On May 28, one of the native men charged in the September shooting incident was acquitted. On May 29 an article was published by the Toronto Star that gave evidence of a secret emergency meeting held by the provincial Interministerial Committee for Aboriginal Emergencies on Sep 5. The reason for the meeting was the occupation of Ipperwash park the day before - the implication was that the shooting of Dudley George the day after was a direct result of a political decision from high up.
At the same time, there is an ongoing land claim (since November 1992) for West Ipperwash. This is some 370 acres of beach-front property of the Kettle Point reserve that had been sold under questionable conditions around 1928. There is a smaller portion of Stoney Point in similar conditions. The non-Native community now living in West Ipperwash are afraid of losing their property and are organized by the Ontario Federation for Individual Rights and Equality (ON-FIRE). The president of ON-FIRE is one of these residents.
According to everyone we spoke to, there is a lot of tension, aggression (verbal and physical), threats and assaults going on in the two Reserves and the white community in between them. Stoney Pointers told of how a box of nails had been scattered on their road, and of people yelling out their windows as they drive by. Local residents spoke of Native people threatening them. Local business and employment is suffering because of the reduction of tourism. A Kettle Point man told of how a white resident had tried to provoke him into a fight while having a camcorder tape the incident.
Relations between the Kettle Point and Stoney Point Reserves has not been good. The Kettle Pointers (who include some of the previous Stoney Pointers) consider Stoney Point to be a part of their community, and appear to have had their own hopes for the use of the returned land. The Stoney Pointers who are currently occupying the land are clear that they are a separate First Nation and have not been well taken care of by Kettle Point. Both sides say that history supports their claims, and our research indicates that this is probably true.

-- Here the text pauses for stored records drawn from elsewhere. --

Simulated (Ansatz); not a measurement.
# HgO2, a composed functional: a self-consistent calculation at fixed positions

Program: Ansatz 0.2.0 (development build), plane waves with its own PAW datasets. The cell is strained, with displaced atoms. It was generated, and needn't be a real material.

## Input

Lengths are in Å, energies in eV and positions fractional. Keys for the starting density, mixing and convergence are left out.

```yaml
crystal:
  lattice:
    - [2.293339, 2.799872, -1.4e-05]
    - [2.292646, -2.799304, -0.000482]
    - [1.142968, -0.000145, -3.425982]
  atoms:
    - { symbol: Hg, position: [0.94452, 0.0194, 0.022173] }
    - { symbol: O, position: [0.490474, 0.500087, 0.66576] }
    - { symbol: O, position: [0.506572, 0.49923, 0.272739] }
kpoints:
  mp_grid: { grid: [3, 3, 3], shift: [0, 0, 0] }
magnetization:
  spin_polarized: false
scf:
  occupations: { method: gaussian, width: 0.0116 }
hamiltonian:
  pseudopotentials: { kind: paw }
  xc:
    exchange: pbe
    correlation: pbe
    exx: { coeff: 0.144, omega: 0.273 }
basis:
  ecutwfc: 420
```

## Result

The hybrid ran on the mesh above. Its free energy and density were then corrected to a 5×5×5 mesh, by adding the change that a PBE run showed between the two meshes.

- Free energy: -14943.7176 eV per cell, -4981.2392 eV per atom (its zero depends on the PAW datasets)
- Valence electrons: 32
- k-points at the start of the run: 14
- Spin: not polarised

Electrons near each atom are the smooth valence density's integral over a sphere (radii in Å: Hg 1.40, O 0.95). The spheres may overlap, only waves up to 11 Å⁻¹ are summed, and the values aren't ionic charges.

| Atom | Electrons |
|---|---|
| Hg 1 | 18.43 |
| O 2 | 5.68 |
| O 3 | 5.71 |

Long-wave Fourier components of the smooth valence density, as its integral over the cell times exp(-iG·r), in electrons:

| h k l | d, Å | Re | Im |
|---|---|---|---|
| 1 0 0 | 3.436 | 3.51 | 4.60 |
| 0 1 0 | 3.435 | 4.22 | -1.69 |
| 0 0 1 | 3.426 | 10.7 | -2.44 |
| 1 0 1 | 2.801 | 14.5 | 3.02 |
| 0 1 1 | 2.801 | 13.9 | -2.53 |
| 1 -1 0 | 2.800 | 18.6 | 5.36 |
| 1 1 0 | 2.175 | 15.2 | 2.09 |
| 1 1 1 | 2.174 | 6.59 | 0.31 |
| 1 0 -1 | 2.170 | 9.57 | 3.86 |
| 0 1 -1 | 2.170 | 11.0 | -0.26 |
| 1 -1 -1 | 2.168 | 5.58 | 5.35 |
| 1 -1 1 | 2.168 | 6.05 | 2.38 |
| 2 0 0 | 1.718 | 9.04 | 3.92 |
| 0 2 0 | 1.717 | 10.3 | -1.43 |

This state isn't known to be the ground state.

Nevertheless, during the four days we spent there, we were able to have interviews with many people from all the major groups involved. The interviews gave us a small insight into the complexity of the conflict - the ongoing low-level conflicts, as well as the potential for a violent escalation. Potential flash- points include the release of the SIU report, future trials and legal processes, and confrontations over the park. These hover like lids on a kettle, waiting to boil over again. We hope that a PBI team will be able to offer a useful non-partisan observer presence in the area to:
- help the rebuilding of trust between the various parties and deter further violent incidents
- nurture the space for a just resolution that hears and addresses the valid concerns of all parties
On one side are supporters of the previous chief, Jean-Maurice Matchewan, and his successor, Harry Wawatie, most of who live in Rapid Lake. Although Harry Wawatie was selected as chief in a traditional ceremony, he is not recognized by either the Department of Indian Affairs, nor the opposing side, known as the IBC. In Jan 1996, this Interim Band Council (IBC) was recognized by DIAND as the official representatives for the band until the conflict could be resolved, on the basis of a petition that had been circulated during the previous months.
On Apr 11, Harry Wawatie's side presented a proposal for a fact- finding/mediation process. After a series of public demonstrations by the residents of Rapid Lake that included several days' occupation of the lobby of the DIAND offices, the process was accepted by both DIAND as well as the IBC. The process involves Judge Rejean Paul as chief mediator, with the participation of two elders from outside the Algonquin community, one chosen by each side. The mediation team's mandate has two parts: writing down the band's electoral custom, and addressing the social conflicts within Rapid Lake.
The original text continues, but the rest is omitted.